I acquired an old motorcycle from a friend in the late 80s. The bike has a little value now as a classic bike. I would like to sell the bike. However, I have realized in trying to sell it that I don’t have title. What can I do to acquire title?
You will need to file what is called a quiet title action. For the sake of this article, it is assumed that you have first attempted to contact your friend and track down the title.
A quiet title action is common and starts with the filing of a petition that should include information including the description of the vehicle, how the vehicle was acquired, and the requested relief of absolute ownership of the vehicle.

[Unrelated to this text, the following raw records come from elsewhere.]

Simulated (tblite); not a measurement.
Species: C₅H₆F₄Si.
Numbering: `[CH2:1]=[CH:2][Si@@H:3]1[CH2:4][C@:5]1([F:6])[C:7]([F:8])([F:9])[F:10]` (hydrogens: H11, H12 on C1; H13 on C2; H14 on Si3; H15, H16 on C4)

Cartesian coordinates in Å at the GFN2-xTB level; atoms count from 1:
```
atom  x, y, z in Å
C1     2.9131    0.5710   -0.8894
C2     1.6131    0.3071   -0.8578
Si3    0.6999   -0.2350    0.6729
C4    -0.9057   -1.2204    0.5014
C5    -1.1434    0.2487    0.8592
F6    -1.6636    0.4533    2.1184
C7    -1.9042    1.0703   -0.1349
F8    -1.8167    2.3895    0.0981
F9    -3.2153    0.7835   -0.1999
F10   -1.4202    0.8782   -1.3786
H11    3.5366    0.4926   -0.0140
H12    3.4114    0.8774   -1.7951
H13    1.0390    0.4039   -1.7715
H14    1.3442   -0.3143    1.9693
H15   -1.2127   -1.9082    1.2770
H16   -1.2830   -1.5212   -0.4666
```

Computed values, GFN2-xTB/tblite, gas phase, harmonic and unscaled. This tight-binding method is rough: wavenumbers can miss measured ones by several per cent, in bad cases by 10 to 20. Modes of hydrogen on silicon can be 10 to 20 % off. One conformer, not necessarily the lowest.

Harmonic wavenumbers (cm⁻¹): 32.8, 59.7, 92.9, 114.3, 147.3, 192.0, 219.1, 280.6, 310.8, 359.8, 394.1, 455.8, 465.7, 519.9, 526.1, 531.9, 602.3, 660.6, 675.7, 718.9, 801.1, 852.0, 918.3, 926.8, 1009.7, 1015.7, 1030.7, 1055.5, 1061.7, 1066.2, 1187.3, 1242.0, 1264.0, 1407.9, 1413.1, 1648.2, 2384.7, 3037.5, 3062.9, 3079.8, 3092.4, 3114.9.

If the seller is known, a summons should be sent to the seller through certified mail, return receipt requested. The return receipt should later be filed with the court. In your case, you should send a summons and copy of the petition to your friend.
Additionally, any unknown owners can be notified through publication. This usually involves three consecutive publications in a newspaper notifying others of the quiet title action. An affidavit of publication is also filed with the court.
After a requisite period of time has passed and if no party files an answer to the petition, the matter can be finalized. The court will then issue a final order. A certified copy of the final order can then be sent off to the Department of Motor Vehicles to get a new title issued. They also require an accompanying form to be completed.
Keep in mind that it usually costs several hundred dollars just in court costs and publication fees alone to complete a quiet title action. Accordingly, as a practical matter, sometimes it may not be economical to pursue this approach.